Mr. Johnson's only doubt about making a stock issue was that investors might jump to the conclusion that management believed the stock was overpriced, in which case the announcement might prompt an unjustified selloff by investors. He stressed therefore that the company needed to explain carefully the reasons for the issue. Also, he suggested that demand for the issue would be enhanced if at the same time LA increased its dividend payment. This would provide a tangible indication of management's confidence in the future.

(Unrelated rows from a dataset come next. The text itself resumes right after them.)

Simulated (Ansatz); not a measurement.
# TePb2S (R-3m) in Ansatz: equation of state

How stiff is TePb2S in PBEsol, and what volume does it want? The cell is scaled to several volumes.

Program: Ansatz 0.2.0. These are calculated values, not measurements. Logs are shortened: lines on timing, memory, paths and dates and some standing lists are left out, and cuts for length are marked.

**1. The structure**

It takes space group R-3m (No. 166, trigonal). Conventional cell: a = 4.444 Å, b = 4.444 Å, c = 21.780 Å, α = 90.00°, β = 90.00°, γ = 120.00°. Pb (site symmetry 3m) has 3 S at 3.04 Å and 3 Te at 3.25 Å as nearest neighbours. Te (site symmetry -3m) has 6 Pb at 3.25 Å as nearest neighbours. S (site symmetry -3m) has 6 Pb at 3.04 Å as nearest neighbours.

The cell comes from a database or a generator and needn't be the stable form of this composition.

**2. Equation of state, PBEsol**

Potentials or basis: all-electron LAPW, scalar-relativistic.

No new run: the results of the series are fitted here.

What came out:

These arguments cut little ice with LA's chief executive. "Ed," she said, "I know that you're the expert on all this, but everything you say flies in the face of common sense. Why should we want to sell more equity when our stock has fallen over the past year by nearly a fifth? Our stock is currently offering a dividend yield of 6.5%, which makes equity an expensive source of capital. Increasing the dividend would simply make it more expensive. What's more, I don't see the point of paying out more money to the stockholders at the same time that we are asking them for cash. If we hike the dividend, we will need to increase the amount of the stock issue; so we will just be paying the higher dividend out of the shareholders' own pockets. You're also ignoring the question of dilution. Our equity currently has a book value of $12 a share; it's not playing fair by our existing shareholders if we now issue stock for around $10 a share.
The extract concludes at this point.